Pixel 3, Pixel 3a and even the Pixel 2 receive the new astrophotography feature
Google added several new features for the Pixel 4 line this year including a "secure" Face unlock (that for now unlocks the phone with the user's eyes closed), a 90Hz refresh rate for the display (that still has some restrictions following an update), and Motion Sense. Using Google's radar-based Soli chip, the user can dismiss an alarm, silence a phone call and skip through streaming content with a wave of the hand.
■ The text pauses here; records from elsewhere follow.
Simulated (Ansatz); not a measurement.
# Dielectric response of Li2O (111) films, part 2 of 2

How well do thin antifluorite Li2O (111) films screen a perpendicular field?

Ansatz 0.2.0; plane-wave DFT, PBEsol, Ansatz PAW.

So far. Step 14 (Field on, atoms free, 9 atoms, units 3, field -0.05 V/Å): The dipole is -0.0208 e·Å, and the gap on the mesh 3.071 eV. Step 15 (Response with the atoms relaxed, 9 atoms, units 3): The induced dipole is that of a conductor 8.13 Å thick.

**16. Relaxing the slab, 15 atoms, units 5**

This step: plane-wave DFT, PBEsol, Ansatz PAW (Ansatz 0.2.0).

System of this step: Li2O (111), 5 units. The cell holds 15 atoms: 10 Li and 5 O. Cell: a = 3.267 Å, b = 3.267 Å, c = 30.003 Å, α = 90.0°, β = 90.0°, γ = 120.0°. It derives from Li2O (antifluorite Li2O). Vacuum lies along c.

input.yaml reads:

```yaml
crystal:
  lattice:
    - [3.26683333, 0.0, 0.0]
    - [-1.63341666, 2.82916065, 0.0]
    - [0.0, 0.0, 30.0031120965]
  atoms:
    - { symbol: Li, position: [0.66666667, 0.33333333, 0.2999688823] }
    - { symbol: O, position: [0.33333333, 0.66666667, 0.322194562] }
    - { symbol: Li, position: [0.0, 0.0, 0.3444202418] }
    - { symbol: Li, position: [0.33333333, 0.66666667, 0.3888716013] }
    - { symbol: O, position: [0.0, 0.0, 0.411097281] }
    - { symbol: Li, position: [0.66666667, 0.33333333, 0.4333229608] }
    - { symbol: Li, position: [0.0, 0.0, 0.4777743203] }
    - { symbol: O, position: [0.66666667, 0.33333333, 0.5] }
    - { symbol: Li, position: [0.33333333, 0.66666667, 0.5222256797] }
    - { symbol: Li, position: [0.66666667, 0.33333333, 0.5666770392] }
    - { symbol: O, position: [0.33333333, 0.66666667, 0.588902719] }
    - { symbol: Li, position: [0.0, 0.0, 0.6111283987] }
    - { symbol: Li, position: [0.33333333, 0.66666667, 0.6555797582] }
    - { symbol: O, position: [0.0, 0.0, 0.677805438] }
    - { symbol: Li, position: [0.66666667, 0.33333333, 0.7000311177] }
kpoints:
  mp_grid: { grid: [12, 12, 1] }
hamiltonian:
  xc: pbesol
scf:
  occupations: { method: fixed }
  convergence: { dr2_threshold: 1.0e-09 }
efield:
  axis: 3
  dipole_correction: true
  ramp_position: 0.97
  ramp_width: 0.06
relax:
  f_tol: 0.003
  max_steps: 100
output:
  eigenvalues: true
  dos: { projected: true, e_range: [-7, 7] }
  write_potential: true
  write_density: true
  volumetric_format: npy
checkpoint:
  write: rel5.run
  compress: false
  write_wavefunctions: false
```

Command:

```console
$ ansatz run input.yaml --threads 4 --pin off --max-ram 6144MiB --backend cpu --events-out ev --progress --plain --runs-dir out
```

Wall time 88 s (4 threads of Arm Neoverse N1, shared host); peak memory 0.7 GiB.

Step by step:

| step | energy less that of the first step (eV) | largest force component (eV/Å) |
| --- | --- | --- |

The new Pixel models also feature a second camera on the back for the first time. Besides the usual 12.2MP sensor, there is a 16MP telephoto camera with a 2x optical zoom. But as usual with the Pixel's photographic capabilities, the genius is in the software. Google's latest handsets carry an improved version of Night Sight, which is used to take viewable photos in dark and low-light conditions. With this new version of Night Sight, Pixel 4 users can partake in astrophotography and snap stunning pictures of the night sky.
When the camera is in astrophotography mode, the phone should be placed on a tripod or kept steady by a rock or via some other method. The phone will snap 15 exposures over four minutes. Using AI, the exposures are aligned to account for any movement during the 240 seconds. Pixel 4 users have been taking gorgeous photos of the stars and night sky.
And in typical Google fashion, the company announced earlier this month that the astrophotography feature will be coming to older Pixel models (as will the Recorder app that produces transcriptions on-device in real-time). According to Digital Trends, version 7.2 of the Camera app is rolling out today bringing the astrophotography mode to not only Pixel 3 and Pixel 3a users, but Pixel 2 users as well. Unfortunately for those with an OG Pixel, Google is ending its support of the 2016 models with one last update scheduled for next month. Google Camera 7.2 also adds some UI changes such as larger text and buttons and it brings the camera experience on the older models more in line with what Pixel 4 users have.
Keep in mind that the astrophotography feature does not show up as a separate setting on the app. Once a Pixel user is in Night Sight mode, the phone will recognize when it is being pointed at the dark sky and will show a prompt indicating that the astrophotography mode is enabled.
Version 7.2 of the Google Camera app requires that older Pixel units receiving the update be running on Android 10. You can find the app in the Google Play Store.